You might know I’ve started my own blog called “In Search of Heroes,” and I’m having alot of fun with it- the way I look at it, everything related to reading and writing romance is the search for the hero. Today reinforces my theory because today, my hero is a woman, Susanna Dalton Dalbiac, the Heroine of the Battle of Salamanca..

Susanna was born in 1787 and married James Charles Dalbiac, who had joined the 4th Light Dragoons as a cornet in 1797 and made them his lifelong career. Charles joined the Portugal campaign in April 1809, and when he fell ill of a fever, Susanna rushed to his side to nurse him,
and thereafter stayed with him.

According to William Napier, “This gentle lady has followed her husband through two whole campaigns in the Spanish Peninsula. She has been by his side in every danger- in every vicissitude she has borne her loving share. In all the thrilling movements of the past few days she has ridden close to her husband’s regiment. Again and again has he urged her to seek security but as often she has refused to leave him.”

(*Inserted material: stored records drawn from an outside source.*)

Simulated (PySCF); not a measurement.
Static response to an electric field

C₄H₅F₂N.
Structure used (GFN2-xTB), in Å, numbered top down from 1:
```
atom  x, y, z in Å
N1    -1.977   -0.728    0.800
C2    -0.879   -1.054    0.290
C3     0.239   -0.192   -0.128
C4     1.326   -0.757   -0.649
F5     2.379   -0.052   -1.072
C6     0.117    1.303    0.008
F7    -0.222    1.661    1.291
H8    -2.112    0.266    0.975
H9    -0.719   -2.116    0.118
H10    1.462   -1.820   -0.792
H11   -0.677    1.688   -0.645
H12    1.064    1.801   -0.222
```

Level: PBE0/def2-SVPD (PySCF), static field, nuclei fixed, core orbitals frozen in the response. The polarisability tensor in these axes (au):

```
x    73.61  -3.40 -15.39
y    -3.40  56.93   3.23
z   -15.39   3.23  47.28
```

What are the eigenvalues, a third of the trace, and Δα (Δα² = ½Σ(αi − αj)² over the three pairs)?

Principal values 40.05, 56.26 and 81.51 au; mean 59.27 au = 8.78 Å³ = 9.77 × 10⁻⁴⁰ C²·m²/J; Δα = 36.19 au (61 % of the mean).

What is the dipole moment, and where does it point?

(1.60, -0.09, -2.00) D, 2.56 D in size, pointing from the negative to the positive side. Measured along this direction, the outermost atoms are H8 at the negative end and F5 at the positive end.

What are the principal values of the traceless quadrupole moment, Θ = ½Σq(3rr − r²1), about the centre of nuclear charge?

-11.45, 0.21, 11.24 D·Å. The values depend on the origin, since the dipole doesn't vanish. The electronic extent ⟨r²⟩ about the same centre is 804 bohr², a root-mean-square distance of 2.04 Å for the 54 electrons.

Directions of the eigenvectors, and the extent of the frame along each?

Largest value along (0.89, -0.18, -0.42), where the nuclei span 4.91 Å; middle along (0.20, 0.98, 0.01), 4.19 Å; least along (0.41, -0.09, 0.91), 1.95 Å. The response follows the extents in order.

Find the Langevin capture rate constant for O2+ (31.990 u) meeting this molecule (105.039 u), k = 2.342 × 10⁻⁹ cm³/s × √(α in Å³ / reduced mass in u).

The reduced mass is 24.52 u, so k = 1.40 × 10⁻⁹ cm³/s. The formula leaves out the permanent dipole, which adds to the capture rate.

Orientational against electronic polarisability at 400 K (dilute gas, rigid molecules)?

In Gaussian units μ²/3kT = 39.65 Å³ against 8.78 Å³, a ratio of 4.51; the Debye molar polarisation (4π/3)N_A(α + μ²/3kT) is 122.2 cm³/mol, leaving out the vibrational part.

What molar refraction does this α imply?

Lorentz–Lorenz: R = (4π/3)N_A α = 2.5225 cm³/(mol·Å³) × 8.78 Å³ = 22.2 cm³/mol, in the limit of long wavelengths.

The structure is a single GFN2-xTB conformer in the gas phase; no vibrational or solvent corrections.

On the night before the Battle of Salamanca, Susanna and her husband slept beneath the stars, she wrapped in his greatcoat, when a thunderstorm struck, stampeding the terrified cavalry horses. Charles snatched up his wife to safety atop some artillery pieces, and he climbed up after her, but there were many of the dragoons who were trampled, Thirty horses were still missing the next morning.

Despite such an inauspicious start to the day, Wellington found the advantage he needed in the audacious mistake of his counterpart, Marmont, who thought he was seizing an opportunity to outflank the British-Portuguese Army. But he didn’t know Wellington had judiciously hidden Pakenham’s 3rd Division behind the hill, at an angle to the main force, the very place where Marmont’s troops hurried to attack and turn the British flank. As the French over-extended themselves to trap their foe, Pakenham lunged, cutting off a good part of the French forces. Then
Le Marchant’s Heavy Cavalry came at the enemy in a wild and brutal assault that left the French in ruins and their commander, Thomieres, dead..

The 4th Light Dragoons were a part of Le Marchant’s assault, and Susanna rode after them. As described by Major Elliott, “The cannon shot of the enemy flew past her, the French shells burst all around. Leaden bullets pierced her riding habit in many places.. . The cavalry trumpets rang
out an order, the horses broke into a rapid trot, she drew aside her horse, for she knew that a desperate charge was at that moment to be delivered.”

As the cavalry rode into their own cloud of dust, Susanna spotted a color guard with an arm wound gushing blood, and she bandaged it and gave him wine from her flask. From then on, she raced about from one wounded man to another offering aid, and when her wine was gone, she
bent to a stream to refill her flask, bullets flying all around her and splashing water in her face.

It was many hours later, hunting through the thousands of dead, dying and wounded, not knowing if he lived or had died, before she finally caught up with her husband again, and they embraced on the battlefield. “As the regiment was dismissed from its ranks, all its remaining men gathered around the brave lady with demonstrations of deepest admiration and respect.”

Susanna stayed with her husband until they returned to England, and never returned to the campaign again. In 1814, she gave birth to her daughter, Susanna Stephania Dalbiac, who later married the Scottish Duke of Roxburgh. Many years later, Charles spoke of his wife, “Of this
incomparable wife I will only add that a mind of the most refined cast, and with the frame of body alas too delicate she was, when in the field, a stranger to personal fear.”

In looking for pictures of Susanna, I could find nothing at all. Then I came upon a family genealogy site which showed a picture of her husband James Charles Dalbiac, in his later years, still in uniform, and one of her daughter. But there’s something wrong with that photo. Most of you can probably spot it quickly. The young woman in the photo- probably a photo of a painting- is wearing a dress of the very late 18th or very early 19th Century, when the elder Susanna would have been a young woman. The younger Susanna was not born when this style was in
fashion. So I think the similarity of names fooled someone, and likely the younger Susanna’s husband was better known.

There’s another reason I believe this photo is of Susanna Dalton Dalbiac. When I look at her as a young woman, and at Charles as an older man, there’s just something in their faces. These two were married to each other, don’t you agree?